I'm just wondering -- I realize you've only owned it for a little over three months, but can you give us a sense or can you give us a timeframe if you can't give us a sense now as to when you might be able to come back to us and let us know whether that is looking conservative or not?
Bob Flexon - CFO
Elizabeth, in our own budget and forecast, the spend at NRG Texas at the G&A level of about $60 million and you can see from the numbers that we reported, the run rate is exactly that.
We are still sizing it up and our plan is to bring that back to you during our call for the second quarter results.
For the firming up what the future looks like on synergies.
Elizabeth Parrella - Analyst
Okay, thank you.
Operator
John Kiani, Deutsche Bank.
John Kiani - Analyst
Can you give a little more color on the $200 million of tax benefits identified through South Texas?
Bob Flexon - CFO
Sure.
And I'll just give you the high level, John, on this, but when we originally did the purchase price allocation and for the tax basis step-up, about 80% of the basis step-up was allocated to the fossil fired plants as compared to, say, 20% in round numbers allocated to the nuke.
The way that the tax structure was -- the way the entities were structured we couldn't take advantage of the 20% basis step-up for the nuclear.
So what we have done is we've been able to move that entity to be directly under NRG Inc. and any income that's generated by the nuke will then be offset by the NRG NOL and that leaves the basis back down at the Texas Genco holding company level and that basis is then fully allocated out to the fossil fuel assets.
So you basically get the piece of your purchase price or the basis step-up that was not going to be able to pass through is now allocated entirely to the fossil assets.
So that is $1.1 billion of additional basis step-ups.
If you multiply that by a 40% statutory tax rate, that is $440 million of after-tax benefit.
And then when we profile that out on exactly how do we expect to use that versus our NOL position in the cash flow, the present value of that is in round numbers about $200 million.
So it is a more efficient structure that supports our business far better than what we had and through the additional digging of the legal and tax groups, we've have been able to restructure it and get quite a sizable benefit of the restructuring.
John Kiani - Analyst
Okay, great.
Can you give a little update on the Big Cajun unit for RFP process?
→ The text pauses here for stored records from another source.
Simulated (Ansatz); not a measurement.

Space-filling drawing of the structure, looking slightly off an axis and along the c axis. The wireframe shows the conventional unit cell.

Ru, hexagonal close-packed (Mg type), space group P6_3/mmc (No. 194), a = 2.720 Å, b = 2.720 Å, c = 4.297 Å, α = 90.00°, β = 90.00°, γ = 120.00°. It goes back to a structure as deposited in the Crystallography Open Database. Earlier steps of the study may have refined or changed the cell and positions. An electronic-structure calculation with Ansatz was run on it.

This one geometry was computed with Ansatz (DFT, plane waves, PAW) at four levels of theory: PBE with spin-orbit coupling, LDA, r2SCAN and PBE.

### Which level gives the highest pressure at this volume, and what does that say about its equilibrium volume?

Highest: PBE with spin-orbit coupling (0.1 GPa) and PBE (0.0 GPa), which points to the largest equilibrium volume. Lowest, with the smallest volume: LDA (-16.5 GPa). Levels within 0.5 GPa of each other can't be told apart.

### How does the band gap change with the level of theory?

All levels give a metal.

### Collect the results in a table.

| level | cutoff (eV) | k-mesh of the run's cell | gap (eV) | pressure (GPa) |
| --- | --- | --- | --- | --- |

David Crane - President and CEO
The Big -- in terms of the arrangement of the offtake?
John Kiani - Analyst
For the 675 MW expansion.
David Crane - President and CEO
The keys at this point are really twofold.
One is in terms of arranging the offtake arrangements and negotiations are underway with several counterparties.
Then also with partners, partners who would take their share of the electricity much the way that unit three at Big Cajun is structured, and that is going on as well.
So I think we expect there to be something that we can announce in this area within the next few months, but it is all going quite well at this point.
John Kiani - Analyst
Okay, thanks.
Operator
[Rudy Tolintino], Prudential Equity Group.
Rudy Tolintino - Analyst
Can you give us an idea of -- you talked about that New York capacity values have increased and how much of the increase have you incorporated into your guidance?
And what is the impact of that to your EBITDA?
David Crane - President and CEO
Rudy, when we originally came out with our guidance for 2006 and this is going back to January right before we did all the security launch, we had New York City going down year-on-year by about $95 million and about $50 million of that was on the capacity side.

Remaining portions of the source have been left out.